The Wrong Sword by Ted Mendelssohn
Henry is a faker. He helps trick Parisian nobles into buying fake swords of power, medieval knightly knock-offs, if you will, but when he tricks the wrong person, he suddenly finds himself on an all too real quest for the sword of all swords: Excalibur. You remember that one right? The one King Arthur pulled from a big rock?
The premise of The Wrong Sword would be some pretty stinky fromage if it were completely serious. But it’s not. In fact, I think its anachronistic humor is the best part. The students of Paris spout postmodern theory, at one point Henry gives a knight “A Full Merlin” by disrobing him, and the sword, well, she’s a magical pain in the butt.
The Wrong Sword delivers many laugh-out-loud moments, and the conniving Henry is more real and likeable than perhaps even King Arthur himself.
I have only a few hesitations in recommending this book (why I’ll give it 4 out of 5 stars where they do that kind of thing): not many characters are as well-developed as Henry, and the plot drags at some points even though it’s jam-packed with action—perhaps because not all the narrow escapes are believable and a few scenes are hard to follow. It felt like one more round of editing would have polished The Wrong Sword to a better shine.
That said, The Wrong Sword a really fun adventure story and a great bargain for your e-reader. It brings all the adventure of the Roundtable without any of that high-minded chivalry merde, if you’ll excuse my French.

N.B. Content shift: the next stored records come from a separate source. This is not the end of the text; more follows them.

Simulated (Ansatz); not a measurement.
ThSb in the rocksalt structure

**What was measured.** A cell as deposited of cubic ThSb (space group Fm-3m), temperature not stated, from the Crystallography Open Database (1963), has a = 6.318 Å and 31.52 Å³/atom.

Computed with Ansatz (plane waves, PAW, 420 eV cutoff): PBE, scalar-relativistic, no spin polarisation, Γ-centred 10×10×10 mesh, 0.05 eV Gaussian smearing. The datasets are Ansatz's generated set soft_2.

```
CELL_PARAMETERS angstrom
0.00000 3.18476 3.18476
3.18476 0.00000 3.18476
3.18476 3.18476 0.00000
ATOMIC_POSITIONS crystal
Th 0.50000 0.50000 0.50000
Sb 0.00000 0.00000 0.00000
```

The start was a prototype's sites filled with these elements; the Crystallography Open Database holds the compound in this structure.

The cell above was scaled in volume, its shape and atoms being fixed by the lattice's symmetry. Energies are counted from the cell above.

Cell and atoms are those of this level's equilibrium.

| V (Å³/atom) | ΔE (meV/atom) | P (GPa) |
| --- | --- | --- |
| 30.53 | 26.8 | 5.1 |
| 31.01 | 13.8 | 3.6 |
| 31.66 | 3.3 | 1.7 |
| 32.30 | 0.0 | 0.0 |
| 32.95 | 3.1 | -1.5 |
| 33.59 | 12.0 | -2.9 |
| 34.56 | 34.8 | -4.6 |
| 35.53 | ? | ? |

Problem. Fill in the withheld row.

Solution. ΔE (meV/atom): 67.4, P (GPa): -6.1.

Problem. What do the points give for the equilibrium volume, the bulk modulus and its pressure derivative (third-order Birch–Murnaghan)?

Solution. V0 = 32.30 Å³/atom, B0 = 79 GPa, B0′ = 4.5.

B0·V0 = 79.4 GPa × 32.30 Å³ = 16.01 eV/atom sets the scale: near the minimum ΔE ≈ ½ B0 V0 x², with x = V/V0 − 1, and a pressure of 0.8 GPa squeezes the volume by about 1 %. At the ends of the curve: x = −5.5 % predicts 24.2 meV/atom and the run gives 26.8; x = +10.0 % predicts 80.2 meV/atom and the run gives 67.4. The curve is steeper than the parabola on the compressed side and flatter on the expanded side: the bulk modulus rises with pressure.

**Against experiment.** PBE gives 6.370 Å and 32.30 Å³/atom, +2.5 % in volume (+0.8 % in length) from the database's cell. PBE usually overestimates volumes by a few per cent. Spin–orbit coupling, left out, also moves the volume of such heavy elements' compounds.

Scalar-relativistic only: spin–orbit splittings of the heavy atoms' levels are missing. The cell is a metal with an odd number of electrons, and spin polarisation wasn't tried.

Which reminds me—if you’ve never read any of the great King Arthur stories, here are two classics:
The Sword in the Stone by T. H. White
It’s the whole King Arthur adventure with a side order of political philosophy. “Might makes Right” any one?
The Mists of Avalon by Marion Zimmer Bradley
The Mists tells the whole thing from the so-called ladies’ point of view. And really Morgania (Morgan Le Fay) and Gwenhwyfar are fascinating characters in a tale that is usually a male-dominated sword-fest.